By any standards, 15 consecutive hours of unplanned downtime in a modern-day production system is not acceptable. When those 15 hours are with one of the world’s largest SaaS providers, the impact and reach are enormous. In the case of Salesforce.com, with coming on for 200,000 customers and more than 4 million users, the impact of downtime can affect whole business ecosystems.
When these downtime incidents happen, they highlight how one of the powers of cloud can also be one of its greatest risk factors. For public cloud providers, they operate at massive scale, so when something goes wrong, it tends to happen at scale also. A small mistake can replicate instantly across massive infrastructure, impacting millions of users.

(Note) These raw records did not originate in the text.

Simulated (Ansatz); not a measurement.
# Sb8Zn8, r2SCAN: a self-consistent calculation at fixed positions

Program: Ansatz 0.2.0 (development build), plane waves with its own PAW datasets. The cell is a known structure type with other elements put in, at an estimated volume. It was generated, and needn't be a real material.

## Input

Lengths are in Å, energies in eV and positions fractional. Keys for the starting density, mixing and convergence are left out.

So what happened on Friday last week? The simplified version goes something like this. Salesforce developers implemented a new database script into their live production environment. The script had the unintended consequence of affecting read/write access permissions for all company employees. This gave people unauthorised access to all company files, and according to Salesforce, it impacted one of their SaaS offerings, affecting customers of Salesforce Pardot. To be clear, read, write and access permissions mean that data could be stolen or even maliciously amended or tampered with. The issue was one of massive security compromise. Risk such as that is unacceptable, so “switching off” the service was the only sensible option.
A statement directly from Salesforce explained the situation as follows “To protect our customers, we have blocked access to all instances that contain affected customers until we can complete the removal of the inadvertent permissions in the affected customer orgs. As a result, customers who were not impacted may experience service disruption. In parallel, we are working to restore the original permissions as quickly as possible.”
The event is a stark reminder of the importance of “shared responsibility” for data protection and data security when it comes to any cloud or “as a service” offering. Cloud services are far from immune to mistakes, outages and vulnerabilities, so supplementing their services with your own lines of defence is a sensible thing to do for your business-critical data.
Druva, which delivers cloud-native data protection and management across data centres, cloud workloads and endpoints, has a solution for Salesforce users. According to information shared by Druva’s Chief Technologist, W. Curtis Preston, Salesforce recommends users to “use a partner backup solution that can be found on the AppExchange.” Preston cited several reasons why organisations may not want Salesforce to restore their account – Salesforce.com charges $10,000 to give you an export of your account; Recovery is not quick, as it is described as a manual process that will take Salesforce 6 to 8 weeks to complete, and when they do, it is provided in .CSV files with no metadata. It is up to you to upload the data using the Data Loader. It will be a very involved process that may require the use of professional services, costing you even more.”
Typically, the massive public cloud and “as a service” operators don’t experience such widespread global outages, but unscheduled downtime by cloud providers on a smaller scale is not unsustainable at all. When the big ones like this Salesforce incident occur, it helps to remind that relying on your provider alone to protect and secure your applications and data is not enough for most businesses.